Darren Fichardt played himself into contention in the third round of the Dimension Data Pro-Am with a solid four-under-par 68 on Fancourt’s Montagu course, and in doing so, set himself for a shot at becoming the first man to win the title for a third time.
The players have a round on each of the three Fancourt courses ahead of the 54-hole cut to the top 65 players and ties, and Fichardt found himself in a three-way share of the lead with Dean Burmester, who shot a seven-under 65, and George Coetzee, who was even better with his eight-under 64 – both on Montagu.
“I don’t know what it is about this tournament that I get success at it,” said Fichardt. “I always play well at Fancourt – I’ve won a few tournaments here and I just feel comfortable here. It’s the type of course where everything’s got to be on. You’ve got to hit different types of shots and it’s not just a bomber’s course.”
And while his steadiness stood him in good stead, the other two leaders had some fireworks in their rounds.
Burmester used his length off the tee to come home in five-under 31, closing with a birdie on 17 and an eagle on 18. “I carry a few more bunkers than a couple of other people out here which works in my favour, even with the wind today,” he said. “You know, I hit a lot of two irons on the front nine while other guys were hitting three-wood and driver. That gave me shorter shots in and I managed to control them on these greens which are always tricky.
“And then I putted well – I had 24 putts today. I hit 11 fairways, which seems to be consistent, as I’ve hit 11 each day this week. I’m happy with things, but especially with the big finish, holing two big putts coming in.”
Coetzee also made eagle on the last, but he prefaced that with two birdies on 16 and 17, to go with his three around the turn on nine, 10 and 11. It was a signal for him that he is back on track after his return from a broken ankle.

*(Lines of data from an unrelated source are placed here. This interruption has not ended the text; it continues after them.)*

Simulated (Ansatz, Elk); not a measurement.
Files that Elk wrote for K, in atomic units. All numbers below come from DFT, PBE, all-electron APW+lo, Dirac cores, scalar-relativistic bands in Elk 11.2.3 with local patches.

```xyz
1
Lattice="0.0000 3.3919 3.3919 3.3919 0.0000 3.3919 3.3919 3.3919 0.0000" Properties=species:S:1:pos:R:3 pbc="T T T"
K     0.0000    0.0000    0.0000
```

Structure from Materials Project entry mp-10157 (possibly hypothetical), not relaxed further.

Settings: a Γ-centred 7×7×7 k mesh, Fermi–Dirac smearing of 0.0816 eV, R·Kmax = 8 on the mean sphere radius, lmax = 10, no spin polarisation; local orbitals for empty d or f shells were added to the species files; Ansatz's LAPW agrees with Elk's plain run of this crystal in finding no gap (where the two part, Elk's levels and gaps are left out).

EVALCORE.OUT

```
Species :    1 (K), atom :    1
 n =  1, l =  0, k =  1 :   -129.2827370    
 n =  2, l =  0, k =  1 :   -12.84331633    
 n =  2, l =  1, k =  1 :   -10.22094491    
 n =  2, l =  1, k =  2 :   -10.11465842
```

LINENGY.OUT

“I’ve been saying that I’m playing well but not finishing my rounds properly,” he said. “I can’t complain about that today. It went much better than I thought it could.”
The trio had a two-stroke edge over German Alexander Knappe, who has been using Fancourt as a winter base of operations and showed that local knowledge helps as he carded a two-under 70 to move to 13-under for the tournament.
There are 12 other players within five strokes of the lead, so anything is possible during the final round.
For the three leaders, there is one aim.
“I hope there’s a similar number out there tomorrow,” said Burmester. “I’ll sleep quite easy tonight. I’ll keep the same strategy as I’ve had the whole week and I hope I can come out on top.”
Coetzee was excited at the prospect of having a shot at winning. “It’s been a while since I’ve been in the mix. It’s been six months and now I’m excited and I’m looking forward to playing tomorrow,” he said.
The man who could get his third win was a little cagier. “They set it up pretty easy for us on all three courses over the last three days, so we’ll see what they’ve got in store for us tomorrow,” said Fichardt.